At our parish we often have Latin visitors (at least a couple a week) for Sunday's Divine Liturgy. It is so common in fact that we have people assigned who sit with them throughout the liturgy to help them through it (prop them up with a crude Y-shaped stick after an hour of standing and the like). Afterwards we all go to the fellowship hall and they often come for the food and to ask questions.
Sometimes (often) my own answers aren't sufficient. Even as a teenager I felt compelled to go to the source for answers. I've called authors, news people. priests, and other religious for answers in the past so when asked about the use of "Lord have mercy." I again went to the source... the Greeks!
Here is the answer I received from a Greek Orthodox priest:
Historically the Church has always used Lord Have Mercy. One approach to this topic is to see how it comes out of Scripture, in particular the Gospels. Before we do that though, let's take a quick look at the words. When the seventy were translating the Old Testament from Hebrew to Greek to satisfy the needs to the Hellenistic Jews in Alexandria and other places in the 1st Century BC, they used the Greek word "eleos" or "mercy" for "hesed". Hesed is God's long suffering love that endures with man and rains down his compassion upon us, the world of self-inflicting sinners. By translating it this way, the Jews were asking for God's "hesed", His Mercy; or sometimes even translated "to mega eleos", or "the great mercy."

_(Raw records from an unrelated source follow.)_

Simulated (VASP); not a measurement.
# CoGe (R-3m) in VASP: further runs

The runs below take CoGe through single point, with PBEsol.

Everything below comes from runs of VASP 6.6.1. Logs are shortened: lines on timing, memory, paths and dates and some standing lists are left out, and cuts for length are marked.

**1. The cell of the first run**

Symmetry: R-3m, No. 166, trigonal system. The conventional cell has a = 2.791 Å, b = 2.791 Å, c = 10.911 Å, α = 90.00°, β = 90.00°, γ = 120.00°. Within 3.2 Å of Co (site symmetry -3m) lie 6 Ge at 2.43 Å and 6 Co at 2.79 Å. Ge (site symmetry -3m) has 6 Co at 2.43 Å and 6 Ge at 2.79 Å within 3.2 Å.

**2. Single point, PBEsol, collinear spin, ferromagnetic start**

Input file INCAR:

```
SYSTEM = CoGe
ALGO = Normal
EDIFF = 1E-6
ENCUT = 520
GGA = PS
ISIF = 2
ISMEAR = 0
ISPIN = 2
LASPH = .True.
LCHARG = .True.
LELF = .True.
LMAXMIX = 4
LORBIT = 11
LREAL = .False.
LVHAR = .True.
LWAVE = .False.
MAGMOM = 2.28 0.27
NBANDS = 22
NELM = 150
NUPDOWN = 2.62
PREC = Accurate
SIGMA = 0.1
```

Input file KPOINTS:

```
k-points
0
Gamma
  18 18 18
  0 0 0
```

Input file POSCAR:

In the Gospels we see many examples of people praying for "eleos", this same "hesed" from Jesus Christ, understanding and believing Him to be the Son of the Living God.
One brings to mind the bind man, sitting by the roadside, saying, "Jesus, Son of David, Have mercy on me!" The end result was the attention of the Master and the restoration of sight!
To conclude then in brief, the Church has used this same call on God's mercy, His "hesed" for the salvation and restoration of man to the Kingdom of God.